The scheme document in relation to the Scheme was published on 8 June 2023. The Company announced on 12 September 2023 that the High Court of Justice had sanctioned the Scheme at the Court Sanction Hearing held earlier on the same date.

Egdon Resources has today announced that following the delivery of a copy of the Court Order to the Registrar of Companies today, the Scheme has now become effective in accordance with its terms.

Capitalised terms used in this announcement, unless otherwise defined, have the same meanings as set out in the Scheme Document, a copy of which is available, subject to certain restrictions relating to persons in Restricted Jurisdictions, on the Company’s website.

Settlement

Scheme Shareholders on the register of members of Egdon at the Scheme Record Time, being 6.00 p.m. on 14 September 2023, will be entitled to receive 4.5 pence in cash for each Scheme Share held.

Settlement of the consideration to which any Egdon Shareholder is entitled in respect of the Acquisition will be effected within 14 days of this announcement, being 29 September 2023. 

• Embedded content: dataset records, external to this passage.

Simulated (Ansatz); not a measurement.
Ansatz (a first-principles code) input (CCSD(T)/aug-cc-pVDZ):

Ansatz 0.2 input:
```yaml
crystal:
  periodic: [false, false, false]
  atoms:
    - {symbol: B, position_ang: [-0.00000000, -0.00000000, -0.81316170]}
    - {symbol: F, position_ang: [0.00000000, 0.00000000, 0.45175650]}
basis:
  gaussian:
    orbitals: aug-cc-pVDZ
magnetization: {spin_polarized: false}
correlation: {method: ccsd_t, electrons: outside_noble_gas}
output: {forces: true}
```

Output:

Suspension of trading and cancellation of admission to trading on AIM

Dealings in Egdon Shares on AIM were suspended with effect from 7.30 a.m. today. An application has been made to the London Stock Exchange for the de-listing and cancellation of admission to trading of the Egdon Shares on AIM, which is expected to take effect at or around 7.00 a.m. on 18 September 2023.

Egdon Resources is no longer in an “Offer Period” as defined in the Takeover Code and accordingly the dealing disclosure requirements previously notified to Egdon Shareholders no longer apply.